CASTELGANDOLFO: If you’ve ever wanted to see the world from the viewpoint of a pope, now you can.

The Vatican has turned part of the lavish papal summer estate south of Rome — which the frugal Pope Francis has never used — into a museum and linked it to Rome via a train.

Both were inaugurated on Friday and one of the main draws is a chance to stand at the window overlooking a large courtyard from where popes before Francis blessed crowds every Sunday for weeks during their summer breaks.

Seven large rooms in the now unused villa house a papal portrait gallery and pontifical artefacts, such as intricately embroidered liturgical vestments, elaborate thrones going back hundreds of years, and several pair of papal slippers, including those worn by Pope Pius V, who died in 1572.

Recalling a time when popes preferred pomp, visitors can also inspect the costume of the “mazziere”, or mace bearer, a sort of papal bouncer whose job during the Middle Ages was to elbow people to the side if they got too close as the pontiff passed.

Pope Francis, a workaholic who has also renounced the papal apartments in the Vatican in favour of a suite in a guesthouse, does not take vacations. His shunning of Castelgandolfo led to a drastic decline in tourism that hurt the local economy.

Opening the palace doors “was the pope’s initiative,” said Antonio Paolucci, head of the Vatican Museums. “Francis said ‘I won’t go to Castelgandolfo because I have too much to do at the Vatican’ and so he told me to open the palace and the grounds to the public.

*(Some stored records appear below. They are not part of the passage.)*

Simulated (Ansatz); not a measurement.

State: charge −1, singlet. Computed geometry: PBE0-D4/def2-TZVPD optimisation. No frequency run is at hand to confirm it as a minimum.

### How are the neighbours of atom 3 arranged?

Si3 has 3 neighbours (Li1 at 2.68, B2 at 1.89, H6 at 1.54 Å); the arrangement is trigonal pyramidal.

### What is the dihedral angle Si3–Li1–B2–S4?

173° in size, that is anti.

“The people of Castelgandolfo were certainly disappointed that the pope decided to not spend his summers here. This is a chance to draw attention to the city again and help the economy,” Paolucci said.

A special train will run on Saturdays from the Vatican to Castelgandolfo, about 35km south of Rome.

Tourists can see the Vatican Museums and gardens and then take the train to the Castelgandolfo estate and the satellite museum.

For the inaugural run on Friday, Italy’s state railways used a 100-year-old, coal-powered locomotive that belted out dark clouds of smoke as it left the Vatican pulling antique carriages, including one used by Pope John XXIII in 1962.

At 136 acres (55 hectares) the Castelgandolfo estate is about 25 per cent larger than Vatican City, with woodlands and a working farm with about 100 cows producing 1,300 litres of milk a day.